Re: [Intel-gfx] [RFC PATCH 04/20] drm/sched: Convert drm scheduler to use a work queue rather than kthread

Boris Brezillon <boris.brezillon@xxxxxxxxxxxxx> · Thu, 12 Jan 2023 17:48:33 +0100

On Thu, 12 Jan 2023 16:38:18 +0100
Daniel Vetter <daniel@xxxxxxxx> wrote:

> > >
> > > Also if you do the allocation in ->prepare_job with dma_fence and not
> > > run_job, then I think can sort out fairness issues (if they do pop up) in
> > > the drm/sched code instead of having to think about this in each driver.  
> >
> > By allocation, you mean assigning a FW slot ID? If we do this allocation
> > in ->prepare_job(), couldn't we mess up ordering? Like,
> > lower-prio/later-queuing entity being scheduled before its pairs,
> > because there's no guarantee on the job completion order (and thus the
> > queue idleness order). I mean, completion order depends on the kind of
> > job being executed by the queues, the time the FW actually lets the
> > queue execute things and probably other factors. You can use metrics
> > like the position in the LRU list + the amount of jobs currently
> > queued to a group to guess which one will be idle first, but that's
> > just a guess. And I'm not sure I see what doing this slot selection in  
> > ->prepare_job() would bring us compared to doing it in ->run_job(),  
> > where we can just pick the least recently used slot.  
> 
> In ->prepare_job you can let the scheduler code do the stalling (and
> ensure fairness), in ->run_job it's your job.
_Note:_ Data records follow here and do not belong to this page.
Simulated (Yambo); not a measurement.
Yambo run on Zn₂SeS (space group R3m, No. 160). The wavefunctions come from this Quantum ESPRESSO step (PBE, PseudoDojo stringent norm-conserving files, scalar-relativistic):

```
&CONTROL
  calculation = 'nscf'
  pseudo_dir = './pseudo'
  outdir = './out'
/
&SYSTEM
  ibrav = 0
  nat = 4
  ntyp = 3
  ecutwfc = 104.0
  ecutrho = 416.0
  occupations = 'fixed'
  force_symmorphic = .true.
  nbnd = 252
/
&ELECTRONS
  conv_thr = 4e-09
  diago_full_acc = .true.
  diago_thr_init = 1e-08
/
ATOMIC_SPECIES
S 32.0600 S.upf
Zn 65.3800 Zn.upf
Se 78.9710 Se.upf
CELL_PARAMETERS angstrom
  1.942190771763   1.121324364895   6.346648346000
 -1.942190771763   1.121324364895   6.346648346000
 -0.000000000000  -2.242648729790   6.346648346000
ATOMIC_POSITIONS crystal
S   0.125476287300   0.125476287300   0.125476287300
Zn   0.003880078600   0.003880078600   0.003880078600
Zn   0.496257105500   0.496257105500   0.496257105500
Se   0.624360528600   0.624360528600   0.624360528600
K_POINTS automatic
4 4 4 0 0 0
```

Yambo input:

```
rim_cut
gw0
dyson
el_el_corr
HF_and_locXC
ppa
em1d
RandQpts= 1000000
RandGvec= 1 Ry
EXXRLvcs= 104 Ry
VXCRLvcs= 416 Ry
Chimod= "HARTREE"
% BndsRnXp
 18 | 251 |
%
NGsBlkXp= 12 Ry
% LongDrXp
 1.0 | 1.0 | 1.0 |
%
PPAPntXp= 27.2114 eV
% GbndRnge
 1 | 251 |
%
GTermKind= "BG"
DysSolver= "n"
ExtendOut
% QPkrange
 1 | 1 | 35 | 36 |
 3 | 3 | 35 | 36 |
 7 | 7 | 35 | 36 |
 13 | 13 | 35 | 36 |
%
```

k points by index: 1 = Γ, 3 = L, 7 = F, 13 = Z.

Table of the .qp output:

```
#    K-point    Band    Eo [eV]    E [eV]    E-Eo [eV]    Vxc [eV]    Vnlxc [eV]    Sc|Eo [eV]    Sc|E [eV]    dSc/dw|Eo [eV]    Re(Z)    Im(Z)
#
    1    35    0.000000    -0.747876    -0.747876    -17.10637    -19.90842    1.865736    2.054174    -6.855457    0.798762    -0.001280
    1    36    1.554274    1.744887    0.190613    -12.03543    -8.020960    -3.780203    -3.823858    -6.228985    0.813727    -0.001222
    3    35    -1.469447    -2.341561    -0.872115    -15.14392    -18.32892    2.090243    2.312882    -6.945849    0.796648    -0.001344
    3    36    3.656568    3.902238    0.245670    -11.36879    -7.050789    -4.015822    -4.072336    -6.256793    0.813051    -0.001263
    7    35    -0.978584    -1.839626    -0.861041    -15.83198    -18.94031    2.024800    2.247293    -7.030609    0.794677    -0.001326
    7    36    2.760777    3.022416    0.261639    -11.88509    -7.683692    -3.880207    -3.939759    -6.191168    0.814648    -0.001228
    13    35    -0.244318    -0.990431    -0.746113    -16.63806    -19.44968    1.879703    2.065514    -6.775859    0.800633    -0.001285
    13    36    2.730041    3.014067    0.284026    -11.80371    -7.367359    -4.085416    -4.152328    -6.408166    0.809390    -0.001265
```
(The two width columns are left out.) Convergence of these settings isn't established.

Yeah returning a fence in ->prepare_job() to wait for a FW slot to
become idle sounds good. This fence would be signaled when one of the
slots becomes idle. But I'm wondering why we'd want to select the slot
so early. Can't we just do the selection in ->run_job()? After all, if
the fence has been signaled, that means we'll find at least one slot
that's ready when we hit ->run_job(), and we can select it at that
point.

> The current RFC doesn't
> really bother much with getting this very right, but if the scheduler
> code tries to make sure it pushes higher-prio stuff in first before
> others, you should get the right outcome.

Okay, so I'm confused again. We said we had a 1:1
drm_gpu_scheduler:drm_sched_entity mapping, meaning that entities are
isolated from each other. I can see how I could place the dma_fence
returned by ->prepare_job() in a driver-specific per-priority list, so
the driver can pick the highest-prio/first-inserted entry and signal the
associated fence when a slot becomes idle. But I have a hard time
seeing how common code could do that if it doesn't see the other
entities. Right now, drm_gpu_scheduler only selects the best entity
among the registered ones, and there's only one entity per
drm_gpu_scheduler in this case.

> 
> The more important functional issue is that you must only allocate the
> fw slot after all dependencies have signalled.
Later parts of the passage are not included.